In the realm of Biblical scholarship, I’m certainly a layman, but that doesn’t mean I have to accept this winking appeal to my lax judgment. Perhaps experts have good reason not to jump to Cahill’s conclusions. Despite its unblinking certainty, The Gifts of the Jews does not establish that the Israelites invented monotheism, justice, or individualism. After all, the Egyptian pharaoh Akhnaten may have been the first to declare the existence of only one god, and many of the features of modern Western religion seem to come not from ancient Judaism but from Zoroastrianism. (Cahill mentions Akhnaten in passing but ignores Zoroastrianism altogether.) There’s no major world religion that doesn’t advocate justice, and for individualism we can probably continue to credit the Greeks.

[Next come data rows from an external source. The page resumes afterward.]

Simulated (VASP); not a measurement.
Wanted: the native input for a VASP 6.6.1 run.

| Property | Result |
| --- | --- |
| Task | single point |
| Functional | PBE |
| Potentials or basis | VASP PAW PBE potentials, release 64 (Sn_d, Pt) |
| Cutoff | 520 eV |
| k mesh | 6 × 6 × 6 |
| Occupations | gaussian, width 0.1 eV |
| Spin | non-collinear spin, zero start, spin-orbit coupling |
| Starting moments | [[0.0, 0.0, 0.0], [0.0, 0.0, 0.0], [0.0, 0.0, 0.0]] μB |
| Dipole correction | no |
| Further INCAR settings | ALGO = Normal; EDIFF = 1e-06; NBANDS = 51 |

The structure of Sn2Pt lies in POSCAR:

He has already celebrated the Irish, so Cahill obviously likes underdogs. He has similar sympathies for the Israelites, and identifies them affectionately as “a ragbag of runaway slaves.” But some contemporary scholars think the influence of the early Semites has been historically underestimated and argue that they were wealthier and more powerful than was once believed. Some scholars also now suggest that the Israelites didn’t become true monotheists until after the Assyrians and Babylonians conquered Israel’s two kingdoms in the eighth and sixth centuries B.C.E. (well after the philosophical breakthrough that Cahill attributes to Moses’ receiving the Ten Commandments).

Since this book is intended for a general audience, it contains no footnotes. Instead, Cahill provides an appendix with a few paragraphs about his sources for each chapter. Here he admits to “simplification[s] that I believe do no harm” and to “simpli[fying] complex questions so that my line of argument may appear clearly.” He acknowledges some of the questions that will have occurred to skeptical readers and, remarkably, writes that “to say—unequivocally—that monotheism and individual destiny began with Avraham [Abraham] or that Moshe [Moses] is responsible for new notions of time and moral behavior is more than I mean to affirm.”

Considering that this is exactly what the book affirms, such a caveat is bizarre. Cahill, who blithely credits the Israelites with inventing history because the narrative books of the Old Testament have “a kind of specificity,” reveals his own slippery grasp on the specific. With the author’s last-minute qualification, the hinges fall off his history.